Although in their native habitat they grow on the ground, for us, String Of Pearls is a hanging plant. Mine here in Tucson is now about 30″ long and still growing. I planted it in a large pot with a String Of Hearts plant and a few String Of Bananas cuttings about a year and 3 months ago. You can see how much it’s grown. 1 of my String Of Pearls plants was over 4′ long in Santa Barbara. The other plants I routinely used for cuttings so they never got more than 2′ long.
I’ve found them to grow at a slow to moderate rate. My other plants grow much faster.
Exposure A String Of Pearls plant growing outdoors likes bright light but to be protected from direct, hot sun. In Santa Barbara mine grew in morning sun which was sometimes shrouded by the fog. Here in the desert, any direct sun is a no go. Mine grows on my covered patio in a spot where the light is nice & bright but the plant is protected.
Watering In Tucson, I water my String Of Pearls plant every 7-10 days when it’s cooler & twice a week during the hot summer months. As I said, the patio is covered so it doesn’t get rained on. In my Santa Barbara garden, they got watered less. It’s hard to say how often you need to water yours because I don’t know your growing conditions.
I find String Of Pearls plants need watering a bit more often than most succulents because their stems are so thin. They’re subject to root rot so don’t get overzealous with the watering but on the other hand, don’t let them go bone dry for days.

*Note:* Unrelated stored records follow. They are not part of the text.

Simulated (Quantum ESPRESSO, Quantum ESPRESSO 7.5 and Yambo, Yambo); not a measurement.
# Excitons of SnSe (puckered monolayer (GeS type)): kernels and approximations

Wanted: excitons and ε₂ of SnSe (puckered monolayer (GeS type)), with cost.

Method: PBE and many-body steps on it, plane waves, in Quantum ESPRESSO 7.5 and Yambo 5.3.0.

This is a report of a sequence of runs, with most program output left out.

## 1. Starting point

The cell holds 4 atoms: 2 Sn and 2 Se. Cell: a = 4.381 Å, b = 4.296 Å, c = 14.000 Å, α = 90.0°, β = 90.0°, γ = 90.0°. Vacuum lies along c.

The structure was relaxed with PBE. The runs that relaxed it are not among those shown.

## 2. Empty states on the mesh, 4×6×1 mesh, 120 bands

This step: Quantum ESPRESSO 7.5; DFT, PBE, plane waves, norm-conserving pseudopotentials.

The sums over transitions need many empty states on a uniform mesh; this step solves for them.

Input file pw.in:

Temperature I’ve heard that they can take temps as low as 30F. I never covered mine in Santa Barbara. This winter, we had a 1-night dip to 28 & a few others hovered right at or slightly below freezing. I covered my String Of Pearls plant along with the other “fleshies”. As I said in the video, the pearls look plumper & happier now (it’s late winter) than in late June when the temps are well over 100F. Can you blame them?!
Fertilizer I feed mine the usual: a 1″ layer of worm compost topped with a 1″ layer of compost in the early spring.
Worm compost is my favorite amendment, which I use sparingly because it’s rich. I’m currently using Worm Gold Plus. I use Tank’s local compost. Give Dr. Earth’s a try if you can’t find anywhere you live. Both enrich the soil naturally & slowly so the roots are healthy & the plants grow stronger.
If you have any liquid kelp or fish emulsion, those work fine too. Easy does it with any fertilizer as succulents don’t need much.
Soil Like all succulents, String Of Pearls need a mix which drains well. When I repot my String Of Pearls, I use a local succulent & cactus mix which is good & chunky allowing the water to easily drain out.
If you’re using a store bought succulent & cactus mix like this one, you might consider adding some pumice or perlite to further up the ante on the aeration & lightness factor.
I also mix in a handful or so of organic compost & sprinkle the top with a layer of worm compost when I plant.
Repotting/Transplanting You have to be careful when repotting because those pearls fall off easily. I’ve done a post & video for you to make it easier.
I always make sure the plant & root ball is no more than 1″ below the top of the pot. I’ve found that if it sinks in too low, the chance for rot is greater.